Forecasters warn a record-breaking 'super' El Nino may form by late 2026

Climate scientists are tracking a Pacific Ocean warming pattern that could grow into the strongest El Nino on record. The U.S. National Oceanic and Atmospheric Administration now estimates a 61% probability that an El Nino event will emerge by July, with about a one-in-four chance of it reaching 'very strong' intensity in the central Pacific.
Paul Roundy, an atmospheric science professor at the University at Albany, told BBC Science Focus that he sees roughly a 50% chance the event becomes the strongest in the historical record, up from about 20% only weeks earlier. A super El Nino is generally defined by sea-surface temperatures rising more than 2 C above normal in a key central Pacific region. Only three such events have been documented since reliable records began: 1982 to 1983, 1997 to 1998, and 2015 to 2016.
Warm water building beneath the surface ahead of this event is already about 0.5 C above the conditions that preceded the 1997 to 1998 El Nino, often cited as the most powerful of the 20th century. That extra heat raises the ceiling for how intense the coming event could become, although the final strength depends on winds, ocean mixing and other variables that are hard to forecast months ahead.

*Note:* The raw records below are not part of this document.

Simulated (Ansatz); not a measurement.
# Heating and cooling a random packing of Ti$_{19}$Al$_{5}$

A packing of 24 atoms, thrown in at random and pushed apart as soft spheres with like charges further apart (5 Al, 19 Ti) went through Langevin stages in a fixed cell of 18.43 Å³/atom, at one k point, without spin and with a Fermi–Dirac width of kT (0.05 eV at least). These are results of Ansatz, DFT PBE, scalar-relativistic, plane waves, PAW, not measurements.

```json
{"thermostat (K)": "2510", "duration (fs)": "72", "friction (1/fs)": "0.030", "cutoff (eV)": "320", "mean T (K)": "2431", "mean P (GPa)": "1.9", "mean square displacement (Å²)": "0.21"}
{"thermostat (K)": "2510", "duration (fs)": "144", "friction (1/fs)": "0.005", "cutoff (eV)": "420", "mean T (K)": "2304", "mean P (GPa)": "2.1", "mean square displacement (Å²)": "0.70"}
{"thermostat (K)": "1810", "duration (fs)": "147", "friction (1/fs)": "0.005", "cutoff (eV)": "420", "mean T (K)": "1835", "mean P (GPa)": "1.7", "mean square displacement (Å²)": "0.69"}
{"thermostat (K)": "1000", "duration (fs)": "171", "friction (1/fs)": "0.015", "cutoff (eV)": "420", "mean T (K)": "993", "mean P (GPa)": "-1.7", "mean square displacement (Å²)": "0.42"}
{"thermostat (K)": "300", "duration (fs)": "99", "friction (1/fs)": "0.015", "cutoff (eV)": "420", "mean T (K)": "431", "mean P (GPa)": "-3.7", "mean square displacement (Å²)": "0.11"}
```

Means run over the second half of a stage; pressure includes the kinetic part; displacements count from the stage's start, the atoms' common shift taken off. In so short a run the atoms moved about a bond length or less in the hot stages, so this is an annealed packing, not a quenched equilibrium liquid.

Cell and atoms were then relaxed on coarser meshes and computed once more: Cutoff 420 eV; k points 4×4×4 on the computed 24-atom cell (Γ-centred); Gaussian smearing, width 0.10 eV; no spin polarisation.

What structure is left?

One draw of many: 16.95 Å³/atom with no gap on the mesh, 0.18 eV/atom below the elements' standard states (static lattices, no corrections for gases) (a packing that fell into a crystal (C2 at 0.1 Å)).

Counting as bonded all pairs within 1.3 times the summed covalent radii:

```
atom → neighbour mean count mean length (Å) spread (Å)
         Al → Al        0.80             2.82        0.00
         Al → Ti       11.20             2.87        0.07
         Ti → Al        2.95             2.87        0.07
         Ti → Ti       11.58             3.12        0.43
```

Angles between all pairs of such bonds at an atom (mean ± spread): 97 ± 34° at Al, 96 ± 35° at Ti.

The stakes go beyond a single hot year. A December 2025 study in Nature Communications found that super El Ninos significantly raise the odds of 'climate regime shifts,' abrupt and persistent changes in temperature, sea surface conditions and soil moisture that can linger for years or decades after the event fades.
Researchers caution that probabilistic forecasts are not certainties, and that planning agencies should treat the numbers as a heads-up rather than a guarantee. Even so, water managers, farmers and public health officials are being urged to prepare for drought, flood and heat extremes in the months ahead.